In a notice published today in the Federal Register, the Office of Federal Contract Compliance Programs (OFCCP) deems the two years of pay data being collected by the Equal Employment Opportunity Commission (EEOC) of no use because “it does not expect to find significant utility in the data.”
The pay data collection was instituted in 2016 by the Obama EEOC as a vehicle to enforce gender and race pay equity, but the incoming Trump administration promptly canceled the initiative, saying that the agency hadn’t provided enough time for public commentary.

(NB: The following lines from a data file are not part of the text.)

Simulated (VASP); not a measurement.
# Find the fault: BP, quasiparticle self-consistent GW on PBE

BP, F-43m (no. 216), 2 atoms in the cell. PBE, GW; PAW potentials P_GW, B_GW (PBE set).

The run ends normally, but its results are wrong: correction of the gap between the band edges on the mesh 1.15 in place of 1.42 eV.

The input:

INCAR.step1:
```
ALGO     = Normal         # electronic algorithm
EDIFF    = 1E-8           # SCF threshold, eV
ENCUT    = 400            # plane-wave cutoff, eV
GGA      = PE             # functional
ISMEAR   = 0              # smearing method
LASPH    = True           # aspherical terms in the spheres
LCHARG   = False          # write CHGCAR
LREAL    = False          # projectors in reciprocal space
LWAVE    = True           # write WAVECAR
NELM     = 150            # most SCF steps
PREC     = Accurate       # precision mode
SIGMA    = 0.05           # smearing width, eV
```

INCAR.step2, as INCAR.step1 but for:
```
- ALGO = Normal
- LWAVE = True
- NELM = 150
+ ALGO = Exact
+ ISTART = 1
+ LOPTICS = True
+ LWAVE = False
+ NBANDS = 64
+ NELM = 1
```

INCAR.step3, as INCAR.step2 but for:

The National Women’s Law Center (NWLC) then sued, and a federal judge in the District of Columbia reinstated the data collection for two years. The EEOC keeps trying to wrap up the currently ongoing collection of Component 2 pay data — broken down by job category, race, sex and ethnicity — for 2017 and 2018, but the judge has ordered the agency to keep collecting until at least Jan. 31, 2020. (The original deadline was Sept. 30, 2019.)
In light of the EEOC’s recent announcement that it would not collect data beyond the court-ordered period, coupled with the OFCCP’s dismissal of the data as not useful, Emily Martin, vice president for education and workplace Justice at the NWLC, said that decision “makes it clear that its priority is protecting employers from scrutiny rather than enforcing pay discrimination laws.”